TAGS :Viewed: 7 - Published at: a few seconds ago

[ How can I send a 4 byte header from Java and read it in Python? ]

I am trying to send a message via TCP sockets from a Java application and read it in Python 2.7 I want the first 4 bytes to specify the message length, so I could do:

header = socket.recv(4)
message_length = struct.unpack(">L",header)
message = socket.recv(message_length)

on the Python end.

Java side:

out = new PrintWriter(new BufferedWriter(new StreamWriter(socket.getOutputStream())),true);
byte[] bytes = ByteBuffer.allocate(4).putInt(message_length).array();
String header = new String(bytes, Charset.forName("UTF-8"));
String message_w_header = header.concat(message);

This works for some message lengths (10, 102 characters) but for others it fails (for example 1017 characters). In the case of failing value if I output the values of each bytes I get:

Bytes 0 0 3 -7
Length 1017
Hex string 3f9

Bytes 0 0 3 -17
Length 1007
Hex string \x00\x00\x03\xef

I think this has something to do with signed bytes in Java and unsigned in Python but I can't figure out what should I do to make it work.

Answer 1

The issue is on Java side -- b'\x03\xf9' is not valid utf-8 byte sequence:

>>> b'\x03\xf9'.decode('utf-8')
Traceback (most recent call last):
  File "<stdin>", line 1, in <module>
UnicodeDecodeError: 'utf-8' codec can't decode byte 0xf9 in position 1: invalid start byte

It seems new String(bytes, Charset.forName("UTF-8")); uses 'replace' error handler b'\xef' is the first of three bytes of '\ufffd' Unicode replacement character encoded in utf-8:

>>> b'\x03\xf9'.decode('utf-8', 'replace').encode('utf-8')

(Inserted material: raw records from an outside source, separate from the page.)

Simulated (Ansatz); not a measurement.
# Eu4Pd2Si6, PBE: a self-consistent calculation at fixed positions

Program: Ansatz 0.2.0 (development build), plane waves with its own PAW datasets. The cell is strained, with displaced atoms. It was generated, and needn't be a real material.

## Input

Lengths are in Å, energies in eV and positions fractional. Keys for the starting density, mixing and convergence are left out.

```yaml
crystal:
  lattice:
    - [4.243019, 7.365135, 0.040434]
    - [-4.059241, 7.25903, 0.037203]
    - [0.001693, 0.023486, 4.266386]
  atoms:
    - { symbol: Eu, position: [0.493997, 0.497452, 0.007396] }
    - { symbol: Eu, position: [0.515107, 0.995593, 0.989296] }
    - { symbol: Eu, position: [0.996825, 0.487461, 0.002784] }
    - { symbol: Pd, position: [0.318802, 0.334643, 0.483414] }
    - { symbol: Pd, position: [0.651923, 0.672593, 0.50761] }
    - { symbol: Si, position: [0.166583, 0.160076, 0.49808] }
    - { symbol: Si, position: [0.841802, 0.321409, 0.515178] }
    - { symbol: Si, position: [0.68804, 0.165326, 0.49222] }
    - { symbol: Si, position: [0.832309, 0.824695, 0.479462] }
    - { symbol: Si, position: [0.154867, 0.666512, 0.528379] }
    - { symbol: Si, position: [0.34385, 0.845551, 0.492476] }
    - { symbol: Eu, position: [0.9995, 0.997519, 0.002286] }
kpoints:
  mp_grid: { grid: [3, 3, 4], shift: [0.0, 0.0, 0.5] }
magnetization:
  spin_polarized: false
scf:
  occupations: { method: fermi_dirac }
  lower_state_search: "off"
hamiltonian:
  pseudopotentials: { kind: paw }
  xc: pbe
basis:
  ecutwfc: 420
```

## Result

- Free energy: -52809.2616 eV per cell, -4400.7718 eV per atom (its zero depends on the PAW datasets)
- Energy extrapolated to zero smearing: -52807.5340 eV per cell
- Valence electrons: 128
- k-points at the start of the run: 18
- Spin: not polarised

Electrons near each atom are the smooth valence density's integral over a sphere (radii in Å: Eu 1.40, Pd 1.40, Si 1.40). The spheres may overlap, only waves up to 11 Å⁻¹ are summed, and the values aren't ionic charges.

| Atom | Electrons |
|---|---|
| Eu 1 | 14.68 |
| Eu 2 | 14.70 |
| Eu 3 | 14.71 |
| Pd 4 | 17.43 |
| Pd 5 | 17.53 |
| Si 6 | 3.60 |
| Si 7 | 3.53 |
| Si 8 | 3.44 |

that is why you receive b'\x03\xef' instead of b'\x03\xf9' in Python.

To fix it, send bytes in Java instead of Unicode text.

Unrelated, sock.recv(n) may return less than n bytes. If the socket is blocking; you could create a file-like object using file = sock.makefile('rb') and call file.read(n) to read exactly n bytes.